All Shook Up May 2008

Dunmow Broadcast & Recorder
Dick Whittington Jan 2008
The Weekly News Review by Michael Gray
Always a seasonal treat to travel to Little Waltham for their traditional village panto. And this Dick was one of the best of recent years.
Beautifully painted sets, a good band, two classic routines impeccably done, plus ripe rhyming couplets and reality TV, all directed by the sure hand of Susan Butler.
A strong cast was led by stalwarts Richard Butler and Gill Haysham. It was a pleasure to watch them work off each other and the volatile matinee house: the front-cloth banter leading up to 'A You're Adorable' was pure magic. Sable Corrie purred and preened inside a wonderful costume as Tommy; her foe King Rat was Mike Lee, also magnificently dressed as a rodent Goth. Steve Buscall blustered nicely as the Captain, with Andy Walker as his first mate. Our level-headed, thigh-slapping hero was Sue Joyce, with Lisa Jones charming as Alice and the inimitable Glyn Jones as her father. And a special word for Karen Wray, promoted from follow-spot to Fairy at four days' notice. I liked the running gags - throwing painful missiles into the wings - though we could have had more groanworthy jokes, and local references.
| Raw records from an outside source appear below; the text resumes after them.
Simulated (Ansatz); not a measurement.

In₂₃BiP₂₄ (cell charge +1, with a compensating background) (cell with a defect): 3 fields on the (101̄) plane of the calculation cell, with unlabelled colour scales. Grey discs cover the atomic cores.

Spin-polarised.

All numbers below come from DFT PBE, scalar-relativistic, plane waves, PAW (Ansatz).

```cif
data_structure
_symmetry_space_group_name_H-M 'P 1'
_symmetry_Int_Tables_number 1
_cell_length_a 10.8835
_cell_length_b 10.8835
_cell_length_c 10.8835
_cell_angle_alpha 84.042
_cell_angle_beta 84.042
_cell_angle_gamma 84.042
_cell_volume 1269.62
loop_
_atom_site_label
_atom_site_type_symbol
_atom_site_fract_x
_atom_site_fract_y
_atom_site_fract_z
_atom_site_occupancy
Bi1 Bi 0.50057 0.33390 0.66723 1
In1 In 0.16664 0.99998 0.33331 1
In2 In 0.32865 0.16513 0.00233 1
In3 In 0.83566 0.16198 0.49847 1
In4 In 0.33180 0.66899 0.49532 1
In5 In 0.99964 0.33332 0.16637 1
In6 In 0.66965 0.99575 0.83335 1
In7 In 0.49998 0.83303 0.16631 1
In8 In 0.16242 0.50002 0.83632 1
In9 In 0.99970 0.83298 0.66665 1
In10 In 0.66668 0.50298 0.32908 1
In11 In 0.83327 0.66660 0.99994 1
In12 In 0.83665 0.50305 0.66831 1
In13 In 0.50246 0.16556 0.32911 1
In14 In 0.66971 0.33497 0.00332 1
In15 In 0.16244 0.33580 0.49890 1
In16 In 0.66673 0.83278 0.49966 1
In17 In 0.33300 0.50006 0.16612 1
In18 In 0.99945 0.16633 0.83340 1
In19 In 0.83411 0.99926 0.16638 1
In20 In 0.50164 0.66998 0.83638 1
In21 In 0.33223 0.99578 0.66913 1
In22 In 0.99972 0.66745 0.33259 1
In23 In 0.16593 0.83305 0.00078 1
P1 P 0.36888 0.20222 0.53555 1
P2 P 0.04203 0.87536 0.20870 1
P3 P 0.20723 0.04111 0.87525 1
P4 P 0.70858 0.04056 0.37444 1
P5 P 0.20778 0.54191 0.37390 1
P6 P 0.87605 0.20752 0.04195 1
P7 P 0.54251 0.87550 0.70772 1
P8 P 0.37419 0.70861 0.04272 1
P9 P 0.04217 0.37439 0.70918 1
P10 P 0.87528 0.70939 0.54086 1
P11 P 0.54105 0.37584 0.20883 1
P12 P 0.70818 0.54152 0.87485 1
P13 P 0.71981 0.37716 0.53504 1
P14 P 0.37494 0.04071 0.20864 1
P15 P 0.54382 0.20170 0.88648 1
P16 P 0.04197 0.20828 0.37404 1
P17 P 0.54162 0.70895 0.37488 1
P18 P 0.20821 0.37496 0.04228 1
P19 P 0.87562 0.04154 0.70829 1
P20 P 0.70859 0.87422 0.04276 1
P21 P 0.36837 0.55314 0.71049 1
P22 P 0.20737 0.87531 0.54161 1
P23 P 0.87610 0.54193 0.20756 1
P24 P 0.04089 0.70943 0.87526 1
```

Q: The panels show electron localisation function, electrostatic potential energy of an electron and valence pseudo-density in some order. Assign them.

The Weekly News did get a mention, as did sponsors the Rose and Crown, where we had an excellent Sunday lunch before the show.

Small Miracle
Small Miracle at the Mercury by Neil D’Sonza - June 2007
Six of us went to the Mercury recently and saw the above. Here are two different views of the play.
The scene: A rundown caravan park attached to a religious shrine in rural Ireland.
The Characters: A dysfunctional ‘family’ consisting of mother and 13 year old daughter – Irish, the mother’s boyfriend – Indian and his elderly mother.
Mix in family rows, mysterious phone calls to the dead and a “miracle” which turns the ailing mother into a feisty woman who starts a relationship with the park’s manager, much to the horror of her son.
The second Mercury production staged by placing three banks of seats on the stage fitted this space beautifully. The direction and acting were brilliant. I especially loved the music which merged Iris and Indian together and was accompanied by snatches of dances to match.
There were funny moments and poignant moments but the play as a whole didn’t work. The ending however was intriguing.
After seeing four magnificent productions this was a disappointing end to the season.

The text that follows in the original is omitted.